Uh-Oh, It Worked!

Some of you may have caught David’s comment on my last blog. He shared a story of stopping by a company he’d been pursuing with the intention of connecting with the manager. Luck was on his side. David introduced himself, let the manager know he’d submitted a resume to corporate for an open position and was hoping to meet a live person so the company would be aware of his interest and background. The manager invited him into his office for a chat. Great news! The only snag was David never expected a successful outcome and found himself unprepared for the exchange. He did well enough. The manager picked up the phone and encouraged the human resources contact to call David for an interview. Big thumbs up there. Even though David never expected to actually connect with a decision maker, he managed to pull of a successful outcome. It was more luck than design that got him through this time.

David’s experience isn’t uncommon. Many job seekers become so familiar with failure they come to expect the outcome of their efforts will be negative. When they get a person versus a voice mail or an invitation to sit down in an office versus a nudge to the door, they freeze up. Their minds turn to mush.

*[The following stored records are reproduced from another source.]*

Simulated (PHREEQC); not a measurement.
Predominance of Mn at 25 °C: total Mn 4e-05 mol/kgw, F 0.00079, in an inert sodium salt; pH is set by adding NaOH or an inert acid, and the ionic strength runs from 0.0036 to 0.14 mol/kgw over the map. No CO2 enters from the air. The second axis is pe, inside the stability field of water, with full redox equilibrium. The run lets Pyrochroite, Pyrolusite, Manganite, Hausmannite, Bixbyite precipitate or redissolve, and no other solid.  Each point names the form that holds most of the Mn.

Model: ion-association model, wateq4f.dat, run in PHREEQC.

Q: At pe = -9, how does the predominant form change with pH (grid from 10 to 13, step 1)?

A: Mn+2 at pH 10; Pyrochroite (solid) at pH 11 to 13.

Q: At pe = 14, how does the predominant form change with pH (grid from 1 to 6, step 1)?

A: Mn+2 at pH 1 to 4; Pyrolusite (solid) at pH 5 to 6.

It’s crucial every time a job seeker contacts a company the the desired outcome is anticipated. The benefits are two-fold. For one, the individual is prepared to sell himself adequately and make a strong impression. Secondly, going into a situation with the belief success is likely increases the odds of that being true. It’s amazing how much expecting failure can be a self-fulfilling prophecy. It’s human nature people are more likely to do things half monkey if, in their minds, they view the act to be pointless. I guarantee the voice mail you leave when you expect a return call is different than the one you leave when you expect the brush off. The words may be the same, but the tone and pace suffer.

Special thanks to David for sharing his story. Hopefully we all can learn from his experience and remind ourselves to be ready for success.